Lagayscienza wrote: ↑February 4th, 2024, 10:30 pm
LuckyR wrote: ↑February 4th, 2024, 2:40 pm
Lagayscienza wrote: ↑February 4th, 2024, 8:51 am
Homelessness is awful. It happens for all sorts of reasons but it's mainly about having a low, or no, income. Most folks won't sleep rough if they've got money for a room. It's sad to see anyone living on the street but, for some reason, I feel especially sad when I see aging women in my country sleeping rough. How can this happen in a wealthy country!? I think the rental crisis here is making it especially difficult. Even people in work are finding it hard to secure affordable accommodation. I have no idea how people on the dole manage. There has always been poverty but I guess that my post-WW2 generation had an easier time than previous generations and probably easier than later generations will have. In the 1950s and 60s there was full employment, low inflation, home ownership for ordinary people was the Australian dream and not an impossible dream and there was a minimal dole payment for those who fell through the cracks. Things are definitely changing for the worse economically and the working class is getting poorer. And our virtually cashless society has made it even harder for homeless people. I'd often drop a few bucks in a tin but I never have any to drop these days. As for our upside down pear-shaped population pyramid, we can, in part, address it by accepting young immigrants. But we need to be careful if we want to maintain our society as we know it - I don't agree with opening the borders to all. And that's got nothing to do with racism. It's about maintaining the culture and ethos of our country. That can happen no matter what race or color people are, but certain cultures/religions seem more problematic than others. (I'm sure I'll get accused of discrimination for saying that. Oh, well. It's what I think.) I'm an advocate for voluntary euthanasia. I don't want to hang around if I can't look after myself. But I hope our aging population won't mean we start thinking about selectively recommending euthanasia for those who can't afford care. Where would that end? Maybe we'll need to tax the big end of town a wee bit more to ensure it doesn't happen.

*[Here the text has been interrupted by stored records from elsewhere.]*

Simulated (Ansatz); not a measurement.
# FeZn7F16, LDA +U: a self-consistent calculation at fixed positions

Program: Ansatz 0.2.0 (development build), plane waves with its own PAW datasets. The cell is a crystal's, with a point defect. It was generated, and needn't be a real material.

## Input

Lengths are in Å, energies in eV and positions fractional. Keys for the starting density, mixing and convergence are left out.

Sounds logical and that's what I used to assume. Yet poverty (or low income) is not associated with homelessness, high housing prices are. Look at Detroit, it has the highest poverty rate of any large city in the US, yet on any given night has only 1500 persons experiencing homelessness. Why? Because it has an abundance (some would say, overabundance) of housing, thus has very low housing costs.
It's not about poverty, it's about restricted housing. That's why the top cities for homelessness are located in New York and California. California isn't where poverty is concentrated. Los Angeles has 1/3 the poverty rate of Detroit but has the third highest homeless rate in the US.
If you want to address homelessness allow developers and builders to do what they do, build housing.
Detroit's population has been in freefall from around 1960. It fell from 1,849,568 in 1960 to 639,111 in 2020. I think that might explain the lower house prices and the high availability of housing stock in Detroit. And it might go some way to explaining the low level of homelessness there. I agree that some streamlining of approvals may help get more houses built more quickly but you have to be careful with that as Sy Borg pointed out. You don't want substandard homes and shanty towns in high risk areas that make insurance unaffordable.
When you boil it down, I think it really is about poverty, mostly due to unemployment and poorly paid jobs. If people had well paid jobs and the money to buy houses market forces would make sure houses get built.
You are correct about the reason why Detroit has ample housing. I'm correct that ample housing drives down the cost of housing, which drives down homelessness.
If it makes you feel any better, before I knew about the data, I too "thought" poverty drove homelessness. But there's a reason Sociologists do research and don't just fly by the seat of their pants.
"In a 2022 book titled "Homelessness is a Housing Problem", Clayton Page Aldern (a policy analyst and data scientist in Seattle) and Gregg Colburn (an assistant professor of real estate at the University of Washington's College of Built Environments) studied per capita homelessness rates across the country along with what possible factors might be influencing the rates and found that high rates of homelessness are caused by shortages of affordable housing, not by mental illness, drug addiction, or poverty.[11][101][102]
They found that mental illness, drug addiction and poverty occur nationwide, but not all places have equally expensive housing costs.[101]: 1 One example cited is that two states with high rates of opioid addiction, Arkansas and West Virginia, both have low per capita rates of homelessness, because of low housing prices.[101]: 1 [102]: 1 With respect to poverty, the city of Detroit is one of the poorest cities, yet Detroit's per capita homelessness rate is 20% that of West Coast cities like Seattle, Portland, San Francisco, Los Angeles, and San Diego"
As to the motivation of developers and builders, there isn't much profit in areas with high housing prices (what we're addressing here) building shanty towns, it's in the middle third of the market. However, adding inventory in the middle third will drive down prices in that sector allowing middle income tenants to move from abnormally high priced lower third housing to middle third housing, thus freeing up lower third housing for the homeless as their prices normalize (lower).
"As usual... it depends."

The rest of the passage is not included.